Written For The Australian - Veteran SMSF operator Giuseppe Coronica disqualified after hitting trouble with ATO
Fifty years of accounting experience, a Fellow of CPA Australia, and yet still banned from running his own self-managed super fund. If that doesn't grab your attention as an SMSF trustee, nothing will.
The case of Giuseppe Coronica is essentially a masterclass in what not to do inside an SMSF, and the Administrative Appeals Tribunal's 45-page decision confirming his disqualification should be required reading for anyone thinking their DIY super gives them a free pass on the rules.
Coronica's issues were extensive. He transferred shares of his private company into his SMSF for $100,000, when the market value was clearly much higher. Over the following six years, the fund pocketed $210,000 in dividends and $90,000 in franking credits, all taxed at 15 per cent rather than his marginal rate. The AAT called it "gaming the system" and found he breached the sole purpose test — the fundamental principle that super exists for retirement benefits, not tax minimisation.
Then there were the related-party loans, the in-house asset limit breaches, livestock proceeds deposited into his personal account, and bare trust arrangements around property deals that fell foul of Section 71 of the SIS Act. All up, the AAT identified 26 regulatory contraventions across two periods.

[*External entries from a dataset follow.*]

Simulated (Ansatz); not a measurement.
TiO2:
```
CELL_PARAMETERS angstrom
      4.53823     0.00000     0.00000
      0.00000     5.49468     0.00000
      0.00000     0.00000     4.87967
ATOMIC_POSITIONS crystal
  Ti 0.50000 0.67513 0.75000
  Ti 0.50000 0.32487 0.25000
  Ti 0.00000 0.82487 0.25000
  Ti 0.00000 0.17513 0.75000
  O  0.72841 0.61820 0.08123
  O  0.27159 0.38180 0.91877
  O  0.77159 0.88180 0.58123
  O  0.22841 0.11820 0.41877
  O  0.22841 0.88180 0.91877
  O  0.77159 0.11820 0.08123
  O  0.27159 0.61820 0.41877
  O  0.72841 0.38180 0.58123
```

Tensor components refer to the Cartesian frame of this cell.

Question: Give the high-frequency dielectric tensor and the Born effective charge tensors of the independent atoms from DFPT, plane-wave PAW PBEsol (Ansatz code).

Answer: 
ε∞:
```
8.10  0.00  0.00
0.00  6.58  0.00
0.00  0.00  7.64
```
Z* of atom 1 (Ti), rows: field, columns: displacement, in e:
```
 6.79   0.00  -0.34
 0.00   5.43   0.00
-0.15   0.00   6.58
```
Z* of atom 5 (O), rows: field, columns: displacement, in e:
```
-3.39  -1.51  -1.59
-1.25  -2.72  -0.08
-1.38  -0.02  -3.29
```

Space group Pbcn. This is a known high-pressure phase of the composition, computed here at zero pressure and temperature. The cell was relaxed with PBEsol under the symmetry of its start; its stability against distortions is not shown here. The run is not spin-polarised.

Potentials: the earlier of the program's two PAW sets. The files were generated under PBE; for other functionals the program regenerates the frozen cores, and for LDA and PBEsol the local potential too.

Here's what strikes me. Coronica argued he wasn't a future compliance risk and had an otherwise unblemished record. The regulator disagreed, and the courts backed the ban. In 2023 alone, the ATO disqualified 753 trustees and issued $29m in fines. Experience and professional qualifications don't insulate you.
The lesson for the roughly 1.1 million Australians with money in SMSFs — where average balances are now approaching $1.5m — is simple. Being your own trustee means being accountable for every transaction. Get a proper team around you: a financial adviser, a competent fund accountant, and an independent auditor. It's cheaper than the alternative.